While it is always difficult to isolate which individuals definitively benefit from broad-based changes, among those who in February did see a steep bail reduction were San Jose twin brothers Clifford and Clinton Pappadakis. The former coaches at city schools were brought up on child pornography charges but released with zero bail payment, in lieu of the usual $25,000 bail for similar charges.
Now, Cordell says, the question is whether recalling Persky would encourage judges to dole out harsher sentences across the board, negating any sentencing or bail reforms that could help minority defendants in particular.
“The term Persky’d is now being used by judges,” Cordell said.
As in, if a judge approves a potentially controversial plea deal or shows what could be perceived as leniency toward any type of defendant, that judge, too, could be subject to recall. Recall supporters argue that such political calculus is already part of the drill in a system where judges are elected by the public, but Cordell said the precedent would erode insulation judges are historically granted compared with other elected officials such as mayors or city council members.
“If judges fear getting Persky’d, we are already losing our independent judiciary,” Cordell said. “That’s exactly what this recall portends.”
One complicating factor—as with many of California’s most controversial political issues, from housing to drug policy—is that both sides see themselves as progressive.
Dauber contends that the justice system is not “zero-sum,” and that mass incarceration can be overhauled while also increasing penalties for sex offenders.
Though Cordell told CBS News at the time of the Turner verdict that sentencing language deferential to the defendant was “basically code for white privilege,” she said the recall goes too far and that campaigners have distorted Persky’s record.
“Especially to women who think this is about #MeToo and white privilege; it’s not,” Cordell said. “It has been co-opted.”
The Succession Question
While the recall is contentious, whether Persky should be removed is just one of two related ballot questions voters will weigh in June. The other: who should succeed him?
“A lot of people I’ve talked to are like, ‘Oh, if he gets recalled, then you’re running?” said Superior Court judge successor candidate Angela Storey, a civil attorney with San Jose private practice Storey & Storey.
“No,” Storey said. “You remember Gray Davis?”
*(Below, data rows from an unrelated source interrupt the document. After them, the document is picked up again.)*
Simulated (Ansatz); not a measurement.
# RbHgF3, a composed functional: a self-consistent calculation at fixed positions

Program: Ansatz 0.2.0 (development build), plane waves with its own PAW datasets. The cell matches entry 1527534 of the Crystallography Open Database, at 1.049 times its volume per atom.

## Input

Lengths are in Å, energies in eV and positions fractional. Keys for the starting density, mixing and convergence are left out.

Storey was referring to the gubernatorial recall of Davis that simultaneously resulted in Arnold Schwarzenegger’s being elected governor of California in 2003. That may be most voters’ most recent reference point, but the state has seen three other judicial recalls.
Whether the election process will be clear to voters this time around is a top concern for the two successor candidates who filed to run ahead of an initial March 2 deadline. Santa Clara County Assistant District Attorney Cindy Hendrickson was the first candidate to enter the race to succeed Persky last year, and Storey waded into the contest in February.
The most important point, both Hendrickson and Storey agree, is that whether a given voter supports the recall of Persky, their vote for a potential successor will still count if he’s ousted. In that case, the successor candidate with more votes would then take the bench seat.
“It’s all going to be on the same ballot,” Hendrickson explained. “Whether you vote for or against the recall, or whether you leave it blank, the vote for the successor still counts.”
Though Storey opposes the recall, she said her dual experience prosecuting and defending clients lends her the perspective to remain neutral as a judge. Hendrickson, meanwhile, supports the recall and touts her experience in both litigation and prosecution as qualifications that spurred her to run in a contentious environment.
“It was going to be politically fraught,” Hendrickson said. “One thing that occurred to me is that a lot of really highly qualified people are going to sit this out.”
She adds that her upbringing in an unusually diverse Virginia family with 11 children, five of them adopted, allows her to “see the world through different eyes.” Storey, meanwhile, was born and raised in Sunnyvale and said she first set her sights on becoming an attorney at age 8.
Compared with the six-figure campaign tabs quickly piling up for the pro- and anti-Persky campaign committees, spending on the succession contest is extremely modest. Hendrickson’s campaign in January disclosed just shy of $7,400 in contributions. Though Storey has not yet filed a formal campaign report, an online fundraising page on the site Crowdpac showed $3,415 contributed toward a $20,000 goal as of March 20.
One of the biggest ironies in the judicial recall is that while judges themselves usually don’t say much of anything in public, the campaigns for and against Persky have gotten extremely vocal.
Both campaigns are quick to offer up reams of tweets, e-mails and speculation about the personal motivations of opponents—as long as it’s not connected back to them.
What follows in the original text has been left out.